As I mentioned, this process became a ghost in the machine and a matter that had never been directly appealed as it is not possible to appeal an entitlement that has never been acknowledged under law by the Corporation.
One has to be aware that the process was inherently flawed and the courts and the government had allowed themselves to be persuaded that the Corporation's actions were lawful based purely on the Corporation's own assertions.
The Corporation's flawed and wholly unlawful "reasoning" was to, in effect, become the "law" that would be applied to all the earners in question from the 1st of April 2008 to the current time of this writing.
As I said in part one of this article, the only chance that this aberration in process would be identified was if someone reverse engineered the entire levy entitlement process. Who would do such a thing? The Corporation had created a system that naturally resulted in having to pay out a fraction of what the law required.
The Corporation has very little interest in law but it has always been highly motivated and determined to deny entitlement where ever and whenever it is possible. The IRD was blind to the situation though it should not have been at certain levels.
Clearly what was needed was a lay advocate who had never done a earnings related claim for a self-employed earner so was determined not to make a fool out of himself.
For this indeed was the case. I had gone to my accountant to go over my end of year documents for Cassandra Shield around April of 2017. This accountant told me of a client who was having problems with ACC and asked if I was willing to look at it.
I agreed to do so but I knew I had some spadework to do. As an unqualified ACC lay advocate who had gone toe to toe with ACC more than once I am completely dependent on being right. If I make a material mistake I will not only lose for the client but I would be open to attack from the Corporation on future appeals.
As it happened this person was a self-employed person who had received a PAYE Income Payment in the form a schedular payment less than four weeks before her incapacitating injury.
To my mind these earnings counted as earnings received immediately before incapacity so therefore my client was entitled to a payout under the employee formula contained in the entitlement clause 38 accordingly.
I noted that the Corporation had already stated that they also were treating these earnings as earnings received immediately before incapacity and therefore the client was entitled to have her compensation calculated under clause 38.
So far so good but the decision provided declined to provide entitlement. Like the Corporation back in 2008 I looked at the matter from the entitlement side of the consideration.
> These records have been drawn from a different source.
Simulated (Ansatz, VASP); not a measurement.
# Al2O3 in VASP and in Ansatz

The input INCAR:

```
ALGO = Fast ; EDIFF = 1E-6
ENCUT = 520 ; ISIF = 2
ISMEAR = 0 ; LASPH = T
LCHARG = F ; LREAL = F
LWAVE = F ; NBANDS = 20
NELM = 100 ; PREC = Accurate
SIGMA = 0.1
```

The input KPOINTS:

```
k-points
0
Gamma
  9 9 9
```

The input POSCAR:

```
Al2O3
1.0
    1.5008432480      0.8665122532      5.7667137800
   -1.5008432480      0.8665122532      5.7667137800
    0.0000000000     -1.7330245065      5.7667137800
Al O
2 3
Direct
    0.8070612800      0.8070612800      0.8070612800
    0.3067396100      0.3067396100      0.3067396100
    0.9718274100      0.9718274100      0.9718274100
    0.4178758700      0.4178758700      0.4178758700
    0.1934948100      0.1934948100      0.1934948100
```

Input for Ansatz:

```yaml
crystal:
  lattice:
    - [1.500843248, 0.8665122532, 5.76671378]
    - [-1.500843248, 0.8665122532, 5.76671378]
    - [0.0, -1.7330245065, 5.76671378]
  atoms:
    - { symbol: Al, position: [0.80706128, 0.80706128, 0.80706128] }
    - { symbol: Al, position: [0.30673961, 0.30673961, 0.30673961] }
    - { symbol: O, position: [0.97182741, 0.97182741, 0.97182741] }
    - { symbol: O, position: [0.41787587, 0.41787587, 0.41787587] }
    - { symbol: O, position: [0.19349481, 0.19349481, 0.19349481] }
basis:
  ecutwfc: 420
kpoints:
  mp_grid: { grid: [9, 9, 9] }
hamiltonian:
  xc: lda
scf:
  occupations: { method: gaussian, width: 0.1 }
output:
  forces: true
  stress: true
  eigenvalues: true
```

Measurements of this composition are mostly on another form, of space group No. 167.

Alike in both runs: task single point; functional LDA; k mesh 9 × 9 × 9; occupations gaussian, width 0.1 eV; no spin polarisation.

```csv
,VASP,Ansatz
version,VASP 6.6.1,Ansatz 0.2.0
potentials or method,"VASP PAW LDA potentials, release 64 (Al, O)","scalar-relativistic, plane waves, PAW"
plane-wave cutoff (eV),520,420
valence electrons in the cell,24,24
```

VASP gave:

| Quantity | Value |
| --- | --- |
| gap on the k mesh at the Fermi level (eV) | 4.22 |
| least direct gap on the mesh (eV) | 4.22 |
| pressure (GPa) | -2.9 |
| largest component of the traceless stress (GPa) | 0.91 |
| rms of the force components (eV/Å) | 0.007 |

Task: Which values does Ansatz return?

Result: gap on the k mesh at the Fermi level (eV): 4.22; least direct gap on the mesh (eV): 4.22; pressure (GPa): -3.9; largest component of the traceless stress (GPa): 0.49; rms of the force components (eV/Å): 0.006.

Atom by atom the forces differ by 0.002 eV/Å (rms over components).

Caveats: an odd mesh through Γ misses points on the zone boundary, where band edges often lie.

I had nothing outside of the most basic understanding of the law's requirements. All the weekly compensation claims I had dealt with were PAYE Salary and Wage claims where the Corporation seeks to decline based on incapacity arguments as their go to.
Once the incapacity argument was won the system took over and the correct compensation provided. This was a whole new level. The Corporation had accepted incapacity on this claim but had declined the client based on vague reasoning around status of earner in relation to the earnings in question.
My original assessment led me to conclude that the claim had been assessed under the wrong formula. The Corporation had issued a decision under clause 38 (2)(c) and I decided that the correct formula should have been the much simpler, and as it happens, the far more lucrative clause 38 (2)(a).
I asked the Corporation to issue a fresh decision and it duly did so, once again deciding to the decline the claim. The 38 (2)(a) formula did not apply because the claimant was not in her first year of self-employment was the reasoning.
A red flag popped up immediately. The Corporation had issued a decision on a requirement was completely absent in the legislation.
(2) The amounts that apply under this subclause are,—
(a) for claimants who first commenced receiving earnings as self-employed persons in the tax year in which the incapacity commenced, the amount calculated using the following formula:
a ÷ b
As anyone with the most rudimentary reading and comprehension skills can clearly see, the legislation that was being applied is completely absent of any first year of self-employment consideration.
I would not be much of an advocate if I failed to spot that highly pertinent consideration and I searched the ACC case law database to see what the courts had to say about a 38 (2)(a) claim.
As it turned out the courts had absolutely nothing to add to the matter. There was not one 38 (2)(a) appeal on record. I noted this fact in the context of how unhelpful that was to the task of addressing the question I sought to seek an answer on.
However one other claim did show up that was an appeal that centered on the Shareholder Employee entitlement found under clause 39 (2)(a).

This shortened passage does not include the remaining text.